94. As to the letters from the Court, it is noted that the complaint concerns three letters and was lodged with the Court on 29 July 2009 (see paragraph 24 above). However, the applicant had become aware of the most recent of the alleged interferences no later than on 11 February 2008 (see paragraph 22 above). Moreover, there is not a sufficient factual basis for considering that any subsequent letters were inspected. It follows that this part of the application has also been lodged out of time and must be rejected in accordance with Article 35 §§ 1 and 4 of the Convention.
95. As to the correspondence between the applicant and Ms Misakyan, the Court observes, by contrast, that the alleged inspection of the correspondence has taken place over a period lasting since 2008 and that at least three letters were inspected until in mid-2009 (see paragraphs 27 and 28 above). The Court thus accepts that the applicant has complied with the six-month rule.
96. The Court concludes therefore that the complaint concerning the inspection of the correspondence between the applicant and Ms Misakyan is not manifestly ill-founded within the meaning of Article 35 § 3 of the Convention. No other ground for declaring it inadmissible has been established.

2. Merits

97. The Court observes, and it is not in dispute between the parties, that Ms Misakyan's letters to the applicant were inspected after their receipt and that the applicant's letters to her were inspected before their dispatch. In the Court's view, the inspection amounted to an "interference" under Article 8 of the Convention.
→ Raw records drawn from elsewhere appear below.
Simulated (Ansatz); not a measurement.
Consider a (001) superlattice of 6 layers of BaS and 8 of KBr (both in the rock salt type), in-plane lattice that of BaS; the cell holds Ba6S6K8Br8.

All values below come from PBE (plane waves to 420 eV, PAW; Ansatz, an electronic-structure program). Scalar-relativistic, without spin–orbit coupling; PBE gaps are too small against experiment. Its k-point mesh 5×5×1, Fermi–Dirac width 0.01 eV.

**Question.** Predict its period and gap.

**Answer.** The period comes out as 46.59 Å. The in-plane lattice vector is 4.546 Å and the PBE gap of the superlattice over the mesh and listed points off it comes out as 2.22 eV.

98. Such an interference will contravene Article 8 unless it is "in accordance with the law", pursues one or more of the legitimate aims referred to in paragraph 2 and is "necessary in a democratic society" in order to achieve them (see, among other authorities, Silver and Others v. the United Kingdom, 25 March 1983, § 84, Series A No. 61, and Savenkovas v. Lithuania, No. 871/02, § 95, 18 November 2008).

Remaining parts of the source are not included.